Want To Avoid People? Then Get This App

Finally, a perfect app for the morning stagger to get coffee on a weekend. If, like us, you worry about running into someone you know and having to make conversation before your caffeine hit, then fear no more.

The app’s name, ‘Cloak’, is instantly appealing to anyone with suspicious leanings and a detective’s imagination. You instantly think of ‘cloak and dagger’, and a very Sherlock Holmes-esque character lurking around the cobblestoned streets. That’s why Melbourne kept the cobblestones, right?

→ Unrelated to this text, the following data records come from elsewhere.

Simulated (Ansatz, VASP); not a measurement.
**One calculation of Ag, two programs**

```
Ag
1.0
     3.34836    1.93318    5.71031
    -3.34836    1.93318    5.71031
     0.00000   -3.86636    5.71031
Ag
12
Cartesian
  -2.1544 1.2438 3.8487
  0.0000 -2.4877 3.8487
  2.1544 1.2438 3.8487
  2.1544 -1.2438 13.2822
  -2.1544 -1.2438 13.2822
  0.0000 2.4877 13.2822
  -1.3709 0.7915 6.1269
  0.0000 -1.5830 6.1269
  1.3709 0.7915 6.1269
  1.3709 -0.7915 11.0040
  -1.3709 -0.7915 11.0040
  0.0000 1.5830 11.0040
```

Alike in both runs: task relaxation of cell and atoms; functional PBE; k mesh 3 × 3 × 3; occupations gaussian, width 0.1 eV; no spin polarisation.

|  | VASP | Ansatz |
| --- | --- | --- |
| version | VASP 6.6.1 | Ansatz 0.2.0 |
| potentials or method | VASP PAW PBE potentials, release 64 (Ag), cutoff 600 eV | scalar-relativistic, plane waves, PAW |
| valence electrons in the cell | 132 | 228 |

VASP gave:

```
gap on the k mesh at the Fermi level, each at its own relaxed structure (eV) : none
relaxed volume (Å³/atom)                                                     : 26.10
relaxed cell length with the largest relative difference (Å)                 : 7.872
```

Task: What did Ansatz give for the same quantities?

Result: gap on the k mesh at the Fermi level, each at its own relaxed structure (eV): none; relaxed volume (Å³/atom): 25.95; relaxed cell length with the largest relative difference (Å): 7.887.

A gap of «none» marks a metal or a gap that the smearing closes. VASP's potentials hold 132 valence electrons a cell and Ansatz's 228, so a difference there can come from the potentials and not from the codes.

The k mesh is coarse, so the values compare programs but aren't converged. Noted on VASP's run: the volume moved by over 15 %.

This app will make many detectives extremely pleased. Given that your average Melbourne private investigator is almost guaranteed to be addicted to coffee (all of ours are), running into people you know at your favourite local cafes is always a danger. Yes, these people might be ‘friends’ with you on Facebook or somewhere, but that doesn’t seriously mean you want to speak to them on a freezing Melbourne morning. The fewer people we speak to before coffee, the better for everyone involved. Thankfully our local baristas know our orders and are used to us grunting instead of doing the language thing.

How does it work? Simply, it links into social network sites and gathers information about the locations of the people you are connected to.

While this isn’t useful for an investigator on a case, since it relies on the person updating their location, it’s a great way to add a little undercover fun to a day when you just don’t feel like dealing with people.

When it first came out, Cloak was initially criticised for not linking to Facebook, the most widely used form of social media. However, in the latest version available for download, it assures us that the app gathers information from four major sites – Instagram, Foursquare, Twitter and now, Facebook. This is a definite improvement from the original app, which came out a few months ago. Obviously the developers wisely listened to the recommendations of their anti-social users.

The app initially got a lot of publicity, and some of it was amusing, like Jimmy Fallon’s take on it:

Cloak app on Tonight Show with Jimmy Fallon from Brian Moore on Vimeo.

Since most people with smartphones who update their location via social media also have high data limits and GPS automatically on, the app works well for avoiding certain kinds of people. However it won’t save you from the lonely old man who lives next door to the café and spends all this time in the front garden, hoping to nab someone to chat to. It also doesn’t save you from all those people who don’t use social media, like your mother’s friends who have known you since you were ‘just this high’.

But hey, it does have its uses. We all have those friends on Facebook who we actually can’t stand, but are too polite to unfriend. Or who we don’t want to unfriend because when we feel depressed we can stalk their photos, and suddenly feel a lot better about ourselves (or wait, is that just me?). These are always the kind of people who want to talk about EVERYTHING when you run into them.

Or for people who remain friends (at least on Facebook) with their exes, this app could be a useful way to avoid the awkward conversation when you run into an ex having Sunday brunch with their new girlfriend/boyfriend. This may mean you don’t go to your favourite café that morning, but thankfully we live in Melbourne, so there will be one almost as good less than a block away.

Sadly though, the Cloak app is only for iPhone users. (Can’t believe that still happens. Everything is on Android!)

On the other hand, when we googled ‘Cloak app on Android’, we found an app with the same name, but that is designed to encrypt your SMS messages so they can only be viewed by using a password.

Now that’s pretty cool. Our investigator brains can think of a few uses for that… both for maintaining the privacy of our clients, and for less wholesome purposes.

Still, it doesn’t beat the iPhone Cloak app in terms of novelty and potential usefulness. After all – we’re private investigators. We don’t want to have to TALK to people. We just like knowing where they are and what they’re doing. What’s wrong with that?